Our cleaner tells you it uses "spectral gating" and we'd rather that meant something to you than sound like incense. Here's the whole idea, no math degree required — including the failure sounds, because knowing why a tool breaks is how you use it well.
Any slice of audio — say, 40 milliseconds of you talking over a fan — can be described as a recipe: this much 100 Hz, this much 250 Hz, this much 4 kHz, and so on. Computing that recipe is what a Fourier transform does, and it's cheap enough that your phone does it thousands of times per second without noticing.
The crucial observation: steady noise has a boring recipe. A fan sounds the same this second as last second — its frequency recipe barely changes. Your voice's recipe, meanwhile, dances around constantly. That difference is the entire trick.
1 – Fingerprint the noise. Find moments where nobody's talking (or use the sample you marked) and average their frequency recipes. That average is the noise profile: how much energy the fan puts at every frequency.
2 – Slice the audio into overlapping frames — ours are about 46 ms, overlapping 75% — and compute each frame's recipe.
3 – Subtract, per frequency. In each frame, any frequency holding barely more energy than the noise profile predicts is mostly noise: turn it down hard. A frequency towering over the profile is mostly voice: leave it alone. This is the "gate" — each of a thousand frequency bands has its own tiny volume fader, adjusted forty times a second.
4 – Smooth and rebuild. Raw gating flickers, so the faders are smoothed across neighbouring frequencies and across time, then the frames are woven back together into audio.
"Musical noise" — faint watery twinkling in the quiet parts — is what under-smoothed gating sounds like: random frequency bins winking on and off. Our temporal smoothing exists specifically to tame this; hearing it means strength is set too hot for how variable your noise is.

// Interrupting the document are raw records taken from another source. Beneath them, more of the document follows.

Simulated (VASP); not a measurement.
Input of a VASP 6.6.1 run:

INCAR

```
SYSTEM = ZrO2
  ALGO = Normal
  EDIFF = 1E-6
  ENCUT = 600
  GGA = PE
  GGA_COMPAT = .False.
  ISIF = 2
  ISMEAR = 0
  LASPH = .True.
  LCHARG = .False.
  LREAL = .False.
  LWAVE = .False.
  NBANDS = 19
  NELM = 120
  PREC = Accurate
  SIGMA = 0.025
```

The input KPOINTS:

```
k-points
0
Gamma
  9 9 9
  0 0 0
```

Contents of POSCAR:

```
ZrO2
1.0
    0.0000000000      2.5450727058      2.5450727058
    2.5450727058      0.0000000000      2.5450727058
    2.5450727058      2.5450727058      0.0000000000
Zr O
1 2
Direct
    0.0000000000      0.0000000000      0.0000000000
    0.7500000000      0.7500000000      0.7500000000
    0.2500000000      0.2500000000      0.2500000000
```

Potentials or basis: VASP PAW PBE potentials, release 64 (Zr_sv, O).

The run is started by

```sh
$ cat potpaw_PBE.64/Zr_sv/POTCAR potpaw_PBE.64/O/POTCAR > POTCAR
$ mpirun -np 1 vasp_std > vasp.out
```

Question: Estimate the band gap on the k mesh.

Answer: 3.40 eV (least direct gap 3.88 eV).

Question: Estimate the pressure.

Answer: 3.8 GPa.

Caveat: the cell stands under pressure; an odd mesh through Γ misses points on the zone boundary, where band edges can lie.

The underwater voice happens when subtraction gets greedy. Consonants and breath sounds are quiet and noise-like by nature; an aggressive gate eats their edges and speech turns soft and gargly. This is the tool working exactly as designed on the wrong settings — which is why the strength slider and the A/B habit matter more than any algorithm choice.
And the honest boundary, one more time: all of this assumes the noise holds still. AI dialogue isolators (the upload-your-file services) attack the moving-noise problem with learned models of what speech is — genuinely different machinery, with its own artifacts and its own privacy bill. For hiss, hum, fans and rooms, the forty-year-old trick, run locally, holds up remarkably well. You now know exactly what the button does.